Tuesday 23 December 2014

Leo Varadkar cut down to size by Chinese basketball star

Published 25/04/2014 | 11:41

Leo Varadkar
Leo Varadkar
Minister for Transport, Tourism and Sport Leo Varadkar meets with members of the Irish Coast Guard
Ministers Alan Shatter and Leo Varadkar
Minister for Transport, Tourism and Sport Leo Varadkar joins race director Eamonn Coghlan, Olympic boxing silver medalist Kenneth Egan and Lord Mayor of Dublin Oisín Quinn to announce details of this year's St Patrick’s Festival 5k.

Tourism Minister Leo Varadkar was cut down to size during a visit to China this week.

At 6’4”, Deputy Varadkar is used to towering over his diminutive Government colleagues.

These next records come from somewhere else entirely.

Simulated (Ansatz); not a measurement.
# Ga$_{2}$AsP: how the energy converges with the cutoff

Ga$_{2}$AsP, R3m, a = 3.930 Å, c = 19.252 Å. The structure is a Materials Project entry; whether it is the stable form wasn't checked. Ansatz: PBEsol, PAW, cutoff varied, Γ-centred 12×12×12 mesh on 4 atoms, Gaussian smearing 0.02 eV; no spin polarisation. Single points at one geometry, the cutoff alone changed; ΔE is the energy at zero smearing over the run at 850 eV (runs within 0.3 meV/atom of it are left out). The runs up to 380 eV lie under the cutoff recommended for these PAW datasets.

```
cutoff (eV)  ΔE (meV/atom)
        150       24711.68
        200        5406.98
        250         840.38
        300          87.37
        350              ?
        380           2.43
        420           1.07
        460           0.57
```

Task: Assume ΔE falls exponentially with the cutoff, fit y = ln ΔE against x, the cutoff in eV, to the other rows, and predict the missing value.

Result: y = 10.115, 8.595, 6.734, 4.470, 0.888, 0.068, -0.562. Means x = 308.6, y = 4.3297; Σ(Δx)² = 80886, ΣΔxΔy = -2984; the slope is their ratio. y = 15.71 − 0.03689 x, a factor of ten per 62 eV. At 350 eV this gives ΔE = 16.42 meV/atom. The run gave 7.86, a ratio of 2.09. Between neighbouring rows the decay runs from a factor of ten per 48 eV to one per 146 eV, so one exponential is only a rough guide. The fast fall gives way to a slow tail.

But the strapping politico was brought down to earth with a bump after an intriguing encounter with Chinese basketball hero Yao Ming.

The Minister posted the snap to his Twitter page.

At an impressive 7’6”, he was once the tallest active player in the NBA.

And the retired Houston Rocket naturally dwarfed the Minister during their meeting, with Mr Varadkar tweeting: “I used to think I was tall…chatting with former basketball star Yao Ming.”

Minister Varadkar flew over to China earlier this week for meetings aimed at developing new aviations links with Ireland.

The trip, which has been organised on the back of The Gathering, is also designed to crack the lucrative Chinese tourism market.

Mr Varadkar addressed the opening of the Global Summit of the World Travel and Tourism Council (WTTC) in the city of Sanya earlier this week.

The minister highlighted Ireland's special 9pc VAT rate for those involved in the tourism sector, as well as the decision to scrap the air travel tax.

"This invitation to take part in the WTTC this year is a strong recognition of the Irish Government's focus on tourism, and its role in creating jobs and supporting incomes," Mr Varadkar said.

"I'm delighted to be here to talk about our tourism strategy including our efforts to promote new air and sea routes into Ireland."

Mr Varadkar is due to meet members of the Irish diaspora in China, including those associated with the GAA.